Re: Question on Unicode data files

From: Kenneth Whistler (kenw@sybase.com)
Date: Mon Feb 26 2001 - 15:28:35 EST


Marco asked:

>
> The Unicode FTP site (ftp://ftp.unicode.org/Public, now temporarily remapped
> on http://www.unicode.org/Public) contains several files with mappings of
> East Asian character sets to/from Unicode.
>
> Are all these sources in sync? If not, which ones is it better to trust?
>
> - UNIDATA/CJKXREF.TXT (containing Big-5, CCCII-1, CNS-1, CNS-2, CNS-E,

Actually: Unihan.txt, as Marco pointed out in his correction.

> EACC=ANSI-Z39-64-89, GB-0=2312-80, GB-1=12345-90, GB-3=7589-87,
> GB-5=7590-87, GB-7=GUCfMC, GB-8=8565-89, JIS-0=X-0208-90, JIS-1=X-0212-90,
> JIS-IBM, KS-C-0=5601-87, KS-C-1=5657-1991, KSC-IBM, Xerox)
>
> - MAPPINGS/EASTASIA/EASTASIA/CJKXREF.TXT (containing same mappings as above)
>
> - MAPPINGS/EASTASIA/EASTASIA/UNIHAN.TXT

The two files in MAPPINGS/EASTASIA/ are old and out-of-date.
MAPPINGS/EASTASIA/UNIHAN.TXT is identical to Unihan-2.txt, which
can be found under /Public/2.1-Update/ The CJKXREF.TXT is even
older.

The current Unihan file is:

/Public/UNIDATA/Unihan.txt

That is the same as /Public/3.0-Update/Unihan-3.txt.

The Unihan file currently under beta review for Unicode 3.1 can
be found in the beta directory:

/Public/3.1-Update/

It will be renamed to Unihan-3.1.txt when the beta period is done, and
will then also appear in the UNIDATA directory as Unihan.txt.
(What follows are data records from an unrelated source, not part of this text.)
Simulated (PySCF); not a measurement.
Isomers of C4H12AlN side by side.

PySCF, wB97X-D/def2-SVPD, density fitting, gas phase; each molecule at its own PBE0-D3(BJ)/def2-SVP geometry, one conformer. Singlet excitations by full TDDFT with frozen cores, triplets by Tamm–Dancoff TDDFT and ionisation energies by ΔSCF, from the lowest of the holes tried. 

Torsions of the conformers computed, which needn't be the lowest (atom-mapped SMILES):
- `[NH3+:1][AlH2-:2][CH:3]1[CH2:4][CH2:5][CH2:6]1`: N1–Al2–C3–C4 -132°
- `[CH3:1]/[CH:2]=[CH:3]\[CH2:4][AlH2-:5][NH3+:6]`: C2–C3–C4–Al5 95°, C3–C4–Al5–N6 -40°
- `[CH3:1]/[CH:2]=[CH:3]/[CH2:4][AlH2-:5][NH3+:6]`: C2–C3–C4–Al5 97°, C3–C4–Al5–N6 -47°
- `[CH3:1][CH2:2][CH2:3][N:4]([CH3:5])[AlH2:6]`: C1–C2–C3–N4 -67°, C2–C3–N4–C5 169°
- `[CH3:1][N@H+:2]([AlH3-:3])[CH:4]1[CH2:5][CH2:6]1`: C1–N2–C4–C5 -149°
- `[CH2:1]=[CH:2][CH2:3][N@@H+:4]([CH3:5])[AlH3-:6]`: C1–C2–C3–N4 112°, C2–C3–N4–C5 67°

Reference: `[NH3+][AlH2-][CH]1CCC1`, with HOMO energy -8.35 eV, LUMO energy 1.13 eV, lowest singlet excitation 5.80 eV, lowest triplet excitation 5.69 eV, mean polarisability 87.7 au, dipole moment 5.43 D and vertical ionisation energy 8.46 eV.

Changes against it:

Everything else under /Public/MAPPINGS/EASTASIA/ constitute
mappings tables to particular code pages, and many of those
are also somewhat out of date.

>
> - MAPPINGS/EASTASIA/EASTASIA/GB/GB12345.TXT
> - MAPPINGS/EASTASIA/EASTASIA/GB/GB2312.TXT

> Moreover, directory UNIDATA contains <UnicodeData.txt> and
> <UnicodeData-Latest.txt>. They seem to always be identical (same date &
> time, same size).
>
> Which one of them is the official Unicode database, and what is the other
> one for?

UnicodeData.txt is the official version. UnicodeData-Latest.txt is a
duplicate placed there because of earlier policy, just in case anyone
still had links pointing to "UnicodeData-Latest.txt" for the current
version, instead of "UnicodeData.txt", so their links would not break.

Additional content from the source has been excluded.